Place value with zeros (whole numbers and decimals) – what’s the quick way to line it up?

I’m cramming for a test and place value keeps tripping me up whenever there are zeros. Simple ones are fine, but toss in a couple zeros and a decimal point and my brain stalls.

Example 1 (whole number): For 3,405,608, I tried labeling from the right: ones=8, tens=0, hundreds=6, thousands=5, ten-thousands=0, hundred-thousands=4, millions=3. So I said the 4 is in the hundred-thousands place and its value is 400,000. That feels right… but then I see the two zeros and start doubting myself. Am I lining this up the smart way, or overthinking it?

Example 2 (decimals): For 0.0704, I keep calling the 7 “seven thousandths,” but someone told me it’s actually hundredths. My attempt at a system is: right of the decimal goes tenths, hundredths, thousandths, ten-thousandths. So I think 0.0704 = 0 tenths, 7 hundredths, 0 thousandths, 4 ten-thousandths. Is that the correct read, or am I still off? What’s a fast mental trick so I don’t have to draw a full place-value chart every time?

Follow-up: Do trailing zeros change anything about the place value I say out loud? Like is 0.50 any different from 0.5 when I’m naming the place of the 5? And if a question says “round to the thousandths,” which digit am I actually checking in something like 0.0704?

If you’ve got a no-nonsense way to lock this down, I’m all ears.

3 Responses

  1. Use the decimal point as your anchor. Moving left gives ones, tens, hundreds, thousands, …; moving right gives tenths, hundredths, thousandths, ten-thousandths, …. Zeros don’t change the place names; they just mark that nothing is in that place. So in 3,405,608 you lined it up correctly: 8 ones, 0 tens, 6 hundreds, 5 thousands, 0 ten-thousands, 4 hundred-thousands, 3 millions, so the 4 is in the hundred-thousands place (value 400,000). In 0.0704, the first digit right of the point is tenths (0), then hundredths (7), then thousandths (0), then ten-thousandths (4), so the 7 is in the hundredths place (value 0.07). Quick worked example: in 1,204.507 the 4 is ones, 0 tens, 2 hundreds, 1 thousands; to the right, 5 tenths, 0 hundredths, 7 thousandths. Trailing zeros don’t change a nonzero digit’s place: in 0.50 and 0.5, the 5 is still in the tenths place (both numbers are equal, though 0.50 shows hundredths precision). For rounding to the thousandths, look at the third digit to the right of the decimal and check the next one: in 0.0704 the thousandths digit is 0 and the next is 4, so it rounds to 0.070 (often written 0.07).

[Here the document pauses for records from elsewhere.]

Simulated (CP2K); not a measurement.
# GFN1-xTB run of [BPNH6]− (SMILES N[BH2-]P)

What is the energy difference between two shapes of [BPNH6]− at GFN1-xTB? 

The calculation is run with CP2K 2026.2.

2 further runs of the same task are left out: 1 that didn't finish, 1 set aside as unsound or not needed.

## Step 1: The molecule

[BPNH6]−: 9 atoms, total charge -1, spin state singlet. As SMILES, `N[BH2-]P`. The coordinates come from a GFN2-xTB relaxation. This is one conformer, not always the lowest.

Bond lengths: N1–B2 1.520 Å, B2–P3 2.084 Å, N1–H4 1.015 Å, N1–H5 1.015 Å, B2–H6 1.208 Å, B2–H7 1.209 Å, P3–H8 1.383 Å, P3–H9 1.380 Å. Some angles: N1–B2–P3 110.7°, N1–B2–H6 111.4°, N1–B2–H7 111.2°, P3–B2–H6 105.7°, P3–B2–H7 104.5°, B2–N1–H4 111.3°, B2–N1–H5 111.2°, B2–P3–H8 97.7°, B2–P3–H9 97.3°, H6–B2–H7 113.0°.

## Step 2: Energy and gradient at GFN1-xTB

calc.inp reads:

  2. You’re on the right track. Zeros are just placeholders; they don’t change other digits’ places. A quick rule that works every time is: start at the decimal point, then count places-left for whole-number places (ones, tens, hundreds, thousands, …) and right for decimal places (tenths, hundredths, thousandths, ten-thousandths, …). Example 1: 3,405,608 labeled from the right gives ones=8, tens=0, hundreds=6, thousands=5, ten-thousands=0, hundred-thousands=4, millions=3, so the 4 is indeed in the hundred-thousands place with value 400,000. Example 2: 0.0704 has 0 tenths, 7 hundredths, 0 thousandths, 4 ten-thousandths, so the 7 is hundredths (value 0.07), not thousandths. Trailing zeros don’t change place value: 0.5 and 0.50 are equal; the 5 is still in the tenths place (you can say “five tenths” or “fifty hundredths”-same value). For rounding to the thousandths, keep the first three digits to the right of the decimal and look at the next one: in 0.0704 the thousandths digit is 0 and the next digit is 4, so it rounds to 0.070 (which is numerically 0.07; keep the zero only if you need to show thousandths). Simple worked example using the same trick: in 48,007.06, the 8 is four steps left of the ones digit, so it’s in the thousands place (value 8,000), and the 6 is two steps right of the decimal, so it’s in the hundredths place (value 0.06). A clear refresher with diagrams is here: https://www.mathsisfun.com/place-value.html

  3. Quick trick: treat the decimal as home base and march places left (ones, tens, hundreds, thousands…) and right (tenths, hundredths, thousandths…); zeros are just empty parking spots that don’t shove anyone over-so 3,405,608 has 4 in the hundred-thousands = 400,000, and 0.0704 has 7 in the hundredths. Trailing zeros don’t change place value (0.5 = 0.50, the 5 is tenths), and to round to the thousandths check the next digit to the right (0.0704 → look at the 4, so it stays 0.070).